Hacker News new | ask | show | jobs
by obscura 1780 days ago
Nice article - I enjoyed reading it. The examples are interesting in that they show how difficult it is to cover all the scenarios one can encounter when trying to anonymise data - e.g., double encoding. However, Avast should have analysed the data, spotted issues like these, and fixed them. Of course, the problem is they didn't have the incentive to do so.

This whole issue is another example of how hard it is for all of us to make good decisions about privacy. Most people wouldn't think about privacy being a problem when using Avast. Even if you do read the privacy policy you actually can't be entirely sure what's being done with your data (which you indicated in your original October 2019 article). However, it appears that you're safe because the data will be anonymised. There's nothing more for you to do at this point other than trust that Avast is handling anonymisation correctly.

I wonder if it's actually possible to anonymise data effectively yet still make it useful. Based on literature such as the academic article you referred to [1] and another I looked at a long time ago [2], it seems to me that with enough seemingly unrelated data you can identify most people.

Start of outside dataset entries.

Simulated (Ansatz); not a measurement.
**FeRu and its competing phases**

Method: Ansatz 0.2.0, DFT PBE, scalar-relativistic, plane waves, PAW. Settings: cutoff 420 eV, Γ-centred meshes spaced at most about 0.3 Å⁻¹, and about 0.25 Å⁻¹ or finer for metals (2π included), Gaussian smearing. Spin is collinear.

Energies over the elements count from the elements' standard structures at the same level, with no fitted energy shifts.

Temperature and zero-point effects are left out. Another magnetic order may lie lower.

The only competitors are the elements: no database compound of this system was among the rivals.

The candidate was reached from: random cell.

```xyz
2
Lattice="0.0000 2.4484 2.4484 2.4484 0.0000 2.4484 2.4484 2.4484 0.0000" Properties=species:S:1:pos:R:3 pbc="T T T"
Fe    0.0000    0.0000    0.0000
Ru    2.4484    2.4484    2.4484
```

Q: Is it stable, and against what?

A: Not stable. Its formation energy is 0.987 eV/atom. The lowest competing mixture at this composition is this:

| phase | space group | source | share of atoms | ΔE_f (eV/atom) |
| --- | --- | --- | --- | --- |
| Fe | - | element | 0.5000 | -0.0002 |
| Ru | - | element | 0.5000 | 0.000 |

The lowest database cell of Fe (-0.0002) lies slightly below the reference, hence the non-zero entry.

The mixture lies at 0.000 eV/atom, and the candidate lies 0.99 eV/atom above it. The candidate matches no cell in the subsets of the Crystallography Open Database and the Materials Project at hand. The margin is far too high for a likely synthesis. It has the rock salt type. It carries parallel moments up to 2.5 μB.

[1] De-anonymizing Web Browsing Data with Social Networks [2] Robust De-anonymization of Large Sparse Datasets

2 comments

The issue isn’t avast failing to anonymize the data sufficiently for this whole thing to be okay. It is that it is like a locksmith and home security company had access to your home and used that access to sneak in and take photos of your family while it sleeps, then dell them with little black bars over the eyes. Even if they anonymize fit slightly better, the avast leadership should go to jail
It definitely is a hard problem. Clearly, if anybody at Avast bothered to look at the data they would have spotted the issues. But even with real effort, it’s hard to anonymize data reliably while keeping it useful.